Urban planner’s holistic approach to urban planning & development – ‘Housing for all’

Urban planner MS Raghavendra outlines a holistic approach to urban planning and development to ensure ‘housing for all.’

Phase I of the much-awaited Pradhan Mantri Awas Yojana (PMAY) is currently underway. The scheme aims to build more than two crore houses across the country to reach its goal of ‘Housing for All by 2022.’

While the initiative is definitely noteworthy, we must ask ourselves whether simply replicating ‘shelter alone’ projects – as the scheme aims to do – is the right way forward. These projects mimic the slum experience where houses are built first, and other infrastructure and services are provided at a later date – if ever. Such initiatives rarely succeed.

Taking into account the experiences of different countries with urban planning and development, I have formulated a six-point plan. I call this the ‘PPP2 Approach’ as it includes the use of Urban Planning Levers, involves the Private Sector, adopts a Shelter Plus approach, requires the Participation of people and calls for Public disclosure of information as well as slum Prevention.

1. Adopt the Shelter Plus approach

Embrace the Shelter Plus approach and ensure that affordable homes as well as their accompanying services and amenities are built together and on time.

Design is linked to sustainability and plays a crucial role in the Shelter Plus approach. Given that cement production consumes nearly one-quarter of the world’s energy resources, the case for green construction – as well as design and planning – gets more compelling every day.

Time is also an important factor. At a time when two-thirds of the construction components are assembled off-site, on-time delivery cannot continue to be an elusive dream.

2. Deploy Urban Planning Levers to Unlock Land


Studies suggest that India needs 4,000 square kilometres of urban land to house its growing urban population. One way to do this efficiently would be to deploy urban planning lever to unlock land and reduce costs. We must look at aggregating undeveloped land and mandating inclusionary zoning to earmark land in cities to house the poor. It is also important that we begin to utilise idle land. In China, no piece of land is left idle for longer than two years.

3. Planning and Participation

Planning goes a long way in ensuring that the shelter needs of all are met.

Cities like Barcelona and New York are products of great planning. They have both adopted a 50:50 ratio of open to built area and have greatly improved liveability.

It is also prudent to plan and provide for multiple mobility options to and from the areas of residence. For instance, in Caracas and Medellin, elevated metro cable lines connect slums with metro stations. Hong Kong too has strategically developed housing along rail lines.

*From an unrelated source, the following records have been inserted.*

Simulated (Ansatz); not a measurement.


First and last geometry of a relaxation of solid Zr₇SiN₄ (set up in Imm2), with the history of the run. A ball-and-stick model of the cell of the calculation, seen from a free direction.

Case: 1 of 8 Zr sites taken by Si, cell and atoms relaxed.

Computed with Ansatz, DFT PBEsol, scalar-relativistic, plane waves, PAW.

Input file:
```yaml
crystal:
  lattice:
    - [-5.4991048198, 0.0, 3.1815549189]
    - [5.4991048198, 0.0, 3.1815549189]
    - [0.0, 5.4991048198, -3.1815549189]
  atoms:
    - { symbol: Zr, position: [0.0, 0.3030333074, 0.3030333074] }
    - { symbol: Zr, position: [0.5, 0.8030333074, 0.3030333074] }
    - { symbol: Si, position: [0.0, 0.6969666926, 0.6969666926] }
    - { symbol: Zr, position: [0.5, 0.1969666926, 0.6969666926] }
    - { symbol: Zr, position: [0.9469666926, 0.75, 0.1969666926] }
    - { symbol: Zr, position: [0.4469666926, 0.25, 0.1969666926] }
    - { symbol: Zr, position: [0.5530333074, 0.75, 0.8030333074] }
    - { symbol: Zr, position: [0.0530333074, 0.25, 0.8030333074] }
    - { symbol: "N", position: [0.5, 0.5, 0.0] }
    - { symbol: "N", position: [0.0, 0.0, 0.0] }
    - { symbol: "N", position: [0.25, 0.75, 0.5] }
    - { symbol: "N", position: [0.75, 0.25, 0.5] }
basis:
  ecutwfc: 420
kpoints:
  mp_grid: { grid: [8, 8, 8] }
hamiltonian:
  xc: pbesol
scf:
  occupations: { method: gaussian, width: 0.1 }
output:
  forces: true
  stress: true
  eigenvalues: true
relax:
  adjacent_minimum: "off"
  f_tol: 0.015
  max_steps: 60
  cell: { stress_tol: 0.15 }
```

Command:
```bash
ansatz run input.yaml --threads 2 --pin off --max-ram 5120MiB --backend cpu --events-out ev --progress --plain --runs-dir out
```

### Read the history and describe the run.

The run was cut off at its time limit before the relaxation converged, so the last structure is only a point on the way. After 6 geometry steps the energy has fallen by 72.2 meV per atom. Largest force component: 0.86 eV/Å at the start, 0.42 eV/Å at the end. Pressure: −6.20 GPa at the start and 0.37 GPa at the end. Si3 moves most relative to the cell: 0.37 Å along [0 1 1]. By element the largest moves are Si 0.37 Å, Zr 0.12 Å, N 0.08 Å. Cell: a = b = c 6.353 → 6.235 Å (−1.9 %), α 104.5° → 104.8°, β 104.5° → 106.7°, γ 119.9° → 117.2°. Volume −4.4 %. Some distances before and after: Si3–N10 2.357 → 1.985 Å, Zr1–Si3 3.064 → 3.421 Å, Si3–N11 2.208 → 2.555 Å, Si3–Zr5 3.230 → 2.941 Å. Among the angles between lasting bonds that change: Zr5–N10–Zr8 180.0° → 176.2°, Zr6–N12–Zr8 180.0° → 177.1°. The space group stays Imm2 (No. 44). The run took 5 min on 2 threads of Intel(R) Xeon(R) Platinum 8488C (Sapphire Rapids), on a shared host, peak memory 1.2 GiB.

Communities should also be involved in decision-making. Whether it is the design of the project or its location, participation of the people is intrinsically linked to the success of the project.

4. Public Disclosure to improve user buy-in


Participation and support of the people can be won by ensuring public disclosure of facts. Ushering in transparency in all dealings will be fruitful, as proven in the case of the out-of-slum movement in Surat, where shelter allotment was conducted through an open lottery.

It is also a good idea to allow people to exchange vouchers so that they can swap their houses for those nearer to their place of work.

5. Involve the Private Sector


A common and often unavoidable problem of affordable housing is the poor quality of construction. This can be combated by encouraging participation of the private sector to ensure quality construction at affordable prices. Developers and builders in the private sector can also be encouraged to reconstitute unsold houses to meet the housing needs of the poor.

6. Prevention is better than cure


Slum prevention can prove to be challenging but I am confident that communication is solving this problem. It is also crucial to direct newcomers in the city to mainstream shelters, rental housing or small plots with services.

Mixed-income development has also proven to aid in slum prevention. However, since the affluent are not comfortable living in the same buildings as the poor, we must work towards bringing in a change in mindset for a more harmonious and egalitarian future.

Through these six-steps, we can successfully move away from the ‘shelter alone’ approach, while continuing to work towards the goal of ‘housing for all.’